SSD Reliability – Evaluating the Reliability of SSD Drives

hard drivehardwaressd

The main advantage of SSD drives is better performance. I am interested in their reliability.

Are SSD drives more reliable then normal hard drives? Some people say they must be because they have no moving parts, but I am concerned about the fact that this is a new technology that is possibly not completely matured yet.

Best Answer

They haven't been around long enough in enough quantities to develop an earned reputation. Flash-wear is the really big one everyone is concerned about, which is why the enterprise SSD drives allocate so many blocks to the bad-block store. Anandtech has run several articles about SSD's over the last couple months and they go into a lot of detail. From what I've read, stability problems are primarily in the consumer market where corners are being cut to bring prices down out of orbit. The SSD's you can buy to put in your fibre channel arrays are a completely different class than the OCZ drives. There is perhaps a much larger stability divide between consumer grade SSD's and enterprise SSD's than there are in consumer SATA drives and enterprise SATA drives.

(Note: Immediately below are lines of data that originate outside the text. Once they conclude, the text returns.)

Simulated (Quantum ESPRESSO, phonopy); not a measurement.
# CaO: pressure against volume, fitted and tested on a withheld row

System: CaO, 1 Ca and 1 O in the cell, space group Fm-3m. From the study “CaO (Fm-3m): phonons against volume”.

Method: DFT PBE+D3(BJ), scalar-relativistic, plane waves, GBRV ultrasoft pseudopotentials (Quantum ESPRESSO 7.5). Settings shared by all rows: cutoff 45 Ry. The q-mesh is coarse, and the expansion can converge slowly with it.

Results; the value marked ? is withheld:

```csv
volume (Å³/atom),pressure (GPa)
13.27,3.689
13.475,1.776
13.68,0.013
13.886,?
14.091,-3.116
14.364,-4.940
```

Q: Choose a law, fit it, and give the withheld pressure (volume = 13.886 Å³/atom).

For more information about enterprise SSDs like the Intel X25, Anandtech has several article about that. Their introductory article about the X25 practically gushed. On the desktop side a recent article about the OCZ Vertex went into some detail about how bad the consumer side of the SSD market really was, and linked to another article where the problem was originally identified in the tech media. In short, consumer-grade SSDs were tweaked to provide massive sequential I/O numbers with little regard to actual usage patterns. The OCZ Vertex is a consumer-grade SSD that can approach the Intel for performance, but it requires babying to get there. Again, none of these have been on the market long enough for outright failure rates to really emerge. It has only been in the last, oh, 6-8 months that consumer SSD's have gotten cheap enough for mass adoption.


Update 6/2011

Two years later, and we do have some feelings for this now. However, how they're used has evolved. SSDs are used in areas where outright performance can't be economically met with disks, so comparing reliability is something of an apples-to-pears comparison. For servers that need small storage, they usually don't also need high performance on that storage so rotational magnetic media is still used most of the time.

That said, some comparisons can be drawn. SSD are typically used in large storage arrays as the highest tier of performance. In this role I've heard anecdotal reports that SSDs last a lot shorter than the same disks in those arrays. Like, on the order of 10-18 months. This is reflected in the warranty the big storage vendors allow on SSDs.

This may look like "a lot less reliable", but in reality you have to look at it right. Modern top tier SSDs can handle I/O Operations per second into the six digits these days, reaching the performance of even one drive with 15K RPM disks will take well over a hundred spindles. More mid-grade SSDs can do 30-50K I/O Ops, which is still over a hundred 15K disks. Modern disk I/O systems can't keep up with speeds like this, which is why the big array vendors only allow a few SSDs per array relative to disks; they simply can't eek enough performance out of the entire system to keep those things fed.

So in reality, we're comparing a brace of (for example) 8 mid-grade SSDs versus 250 15K drives. Since this is enterprise storage, give them an 80% duty cycle. In the first year a couple of those 15K drives will definitely fail requiring replacement, possibly up to 20. Anecdotaly, half of the SSDs will fail. When looked at it like this, failure rate for performance given, SSDs still aren't up to HDs. When looked at it from an economic point of view, each SSD is worth 31.25 HDs, SSDs are markedly cheaper for the performance given so the increased failure rate is more acceptable since replacement-rate is still probably cheaper in the long run.

Looking at it another way, a direct apples-to-apples comparison, where you subject the same two devices to identical I/O loads over a period of time, SSDs are more reliable these days. Take a 15K drive and a mid-grade SSD (50K I/O Ops/s) and give them both a steady diet of 180 I/O ops, and it is more likely that the SSD will make it to 5 years without fault than the HD. It's a statistical dance to be sure, but that's where things are going now.

Hard-drives still have the edge in the drive-unit failure rate per GB of storage provided. However, this is not a market segment that SSD are intended to be competitive.